Illegal, unregulated, and unreported (IUU) fishing remains one of the greatest threats to marine ecosystems in Africa. The Western Indian Ocean (WIO) is experiencing a remarkable depletion of marine resources and considerable environmental and economic damage due to IUU.
Marine Protected Areas (MPAs) and Locally Managed Marine Areas (LMMAs) are critical to protecting important marine habitats and species in the Western Indian Ocean (WIO). Unfortunately, illegal fishers target MPAs and LMMAs on purpose because they know the fish are more abundant in the MPAs. IUU fishing takes advantage of weak MPA management regimes, particularly where MPAs lack the capacity and resources for effective monitoring, control, and surveillance (MCS).

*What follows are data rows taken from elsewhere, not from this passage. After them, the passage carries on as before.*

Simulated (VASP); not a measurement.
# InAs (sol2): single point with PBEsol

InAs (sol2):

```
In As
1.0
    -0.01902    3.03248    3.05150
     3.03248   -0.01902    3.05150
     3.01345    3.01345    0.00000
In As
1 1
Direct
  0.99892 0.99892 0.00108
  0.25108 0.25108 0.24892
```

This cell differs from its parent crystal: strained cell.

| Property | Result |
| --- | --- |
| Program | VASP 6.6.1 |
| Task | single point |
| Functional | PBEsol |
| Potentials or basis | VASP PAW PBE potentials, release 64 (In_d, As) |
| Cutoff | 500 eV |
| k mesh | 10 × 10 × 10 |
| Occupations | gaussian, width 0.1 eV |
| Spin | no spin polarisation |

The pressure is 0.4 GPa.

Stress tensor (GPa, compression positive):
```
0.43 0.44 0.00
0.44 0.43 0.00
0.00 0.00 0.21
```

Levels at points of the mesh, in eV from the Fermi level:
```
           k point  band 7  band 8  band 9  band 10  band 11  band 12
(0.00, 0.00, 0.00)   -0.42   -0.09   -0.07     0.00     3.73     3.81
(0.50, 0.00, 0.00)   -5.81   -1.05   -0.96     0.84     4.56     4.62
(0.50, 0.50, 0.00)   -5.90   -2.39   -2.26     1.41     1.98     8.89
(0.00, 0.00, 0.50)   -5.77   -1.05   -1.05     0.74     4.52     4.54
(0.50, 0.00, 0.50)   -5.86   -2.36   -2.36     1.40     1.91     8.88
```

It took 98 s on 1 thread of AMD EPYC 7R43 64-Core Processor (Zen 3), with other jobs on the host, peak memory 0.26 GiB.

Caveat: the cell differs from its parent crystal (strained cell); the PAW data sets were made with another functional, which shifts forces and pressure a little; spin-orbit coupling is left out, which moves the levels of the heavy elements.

To restore fish stocks, protect marine and coastal ecosystems, and regenerate the ocean’s health, the WIO region aims to improve the management effectiveness of existing MPAs and LMMAs and increase their coverage to protect critical ecosystems (hence securing the integrity of these vital features of the broader seascape) while unlocking the development potential of the blue economy by securing and enhancing direct benefits to coastal communities. Addressing IUU fishing remains a critical goal to achieve this goal; however, IUU fishing, particularly in Small-scale Fisheries (SSFs), is poorly understood.
A fact-finding study on IUU fishing in WIO SSFs is being conducted as part of this project to improve understanding and regional awareness of IUU fishing in SSFs and to improve MPA management in the Western Indian Ocean region.
WIOMSA is leading the study, which is being funded by the Blue Nature Alliance as part of the Alliance’s ocean conservation work in the WIO region to improve the management effectiveness of MPAs and LMMAs, as well as to improve local livelihoods and community fisheries through biodiversity protection.
1. National Vulnerability Context Factors: Six indicators reflecting governance and macro-economics and which in simple terms establish the wider context in which fisheries, and their management, operate.
2. Fishery-level IUU Vulnerability & IUU Prevalence: A suite of 23 vulnerability indicators and 21 IUU prevalence indicators.